I don't know R, but from reading the documentation it looks like the following would do the trick (albeit in a slightly less general way)

def scale(y, c=True, sc=True):
    x = y.copy()

    if c:
        x -= x.mean()
    if sc and c:
        x /= x.std()
    elif sc:
        x /= np.sqrt(x.pow(2).sum().div(x.count() - 1))
    return x

For the more general version you'd probably need to do some type/length checking.
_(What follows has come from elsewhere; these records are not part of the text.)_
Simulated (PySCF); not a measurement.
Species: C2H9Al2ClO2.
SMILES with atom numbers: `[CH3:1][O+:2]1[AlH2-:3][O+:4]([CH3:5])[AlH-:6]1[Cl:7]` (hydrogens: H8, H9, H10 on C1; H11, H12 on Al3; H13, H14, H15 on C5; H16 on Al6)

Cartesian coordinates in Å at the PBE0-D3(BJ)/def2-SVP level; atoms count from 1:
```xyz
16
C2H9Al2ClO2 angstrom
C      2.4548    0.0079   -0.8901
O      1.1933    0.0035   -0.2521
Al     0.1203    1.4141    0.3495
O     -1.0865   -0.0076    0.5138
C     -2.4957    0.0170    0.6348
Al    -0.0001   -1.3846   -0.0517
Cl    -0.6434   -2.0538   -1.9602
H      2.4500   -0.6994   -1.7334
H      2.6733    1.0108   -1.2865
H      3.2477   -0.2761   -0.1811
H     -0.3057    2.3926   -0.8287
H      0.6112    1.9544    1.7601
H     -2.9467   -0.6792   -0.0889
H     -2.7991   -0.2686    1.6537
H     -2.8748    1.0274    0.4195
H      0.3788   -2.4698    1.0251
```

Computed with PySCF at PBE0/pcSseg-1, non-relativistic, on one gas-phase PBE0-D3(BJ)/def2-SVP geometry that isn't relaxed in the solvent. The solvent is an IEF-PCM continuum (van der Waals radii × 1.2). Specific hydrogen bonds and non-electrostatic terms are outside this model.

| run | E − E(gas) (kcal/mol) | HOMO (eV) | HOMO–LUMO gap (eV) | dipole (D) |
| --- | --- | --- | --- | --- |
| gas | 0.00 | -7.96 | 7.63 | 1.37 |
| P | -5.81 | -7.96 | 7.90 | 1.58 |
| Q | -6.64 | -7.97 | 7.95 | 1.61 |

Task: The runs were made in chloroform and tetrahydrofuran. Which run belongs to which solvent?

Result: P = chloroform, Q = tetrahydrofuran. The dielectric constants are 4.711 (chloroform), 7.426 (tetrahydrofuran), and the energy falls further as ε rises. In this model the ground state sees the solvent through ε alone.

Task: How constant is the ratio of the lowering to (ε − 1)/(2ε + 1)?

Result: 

EDIT: Added explanation of the denominator in elif sc: clause

From the R docs:

 ... If ‘scale’ is
 ‘TRUE’ then scaling is done by dividing the (centered) columns of
 ‘x’ by their standard deviations if ‘center’ is ‘TRUE’, and the
 root mean square otherwise.  If ‘scale’ is ‘FALSE’, no scaling is
 done.

 The root-mean-square for a (possibly centered) column is defined
 as sqrt(sum(x^2)/(n-1)), where x is a vector of the non-missing
 values and n is the number of non-missing values.  In the case
 ‘center = TRUE’, this is the same as the standard deviation, but
 in general it is not.

The line np.sqrt(x.pow(2).sum().div(x.count() - 1)) computes the root mean square using the definition by first squaring x (the pow method) then summing along the rows and then dividing by the non NaN counts in each column (the count method).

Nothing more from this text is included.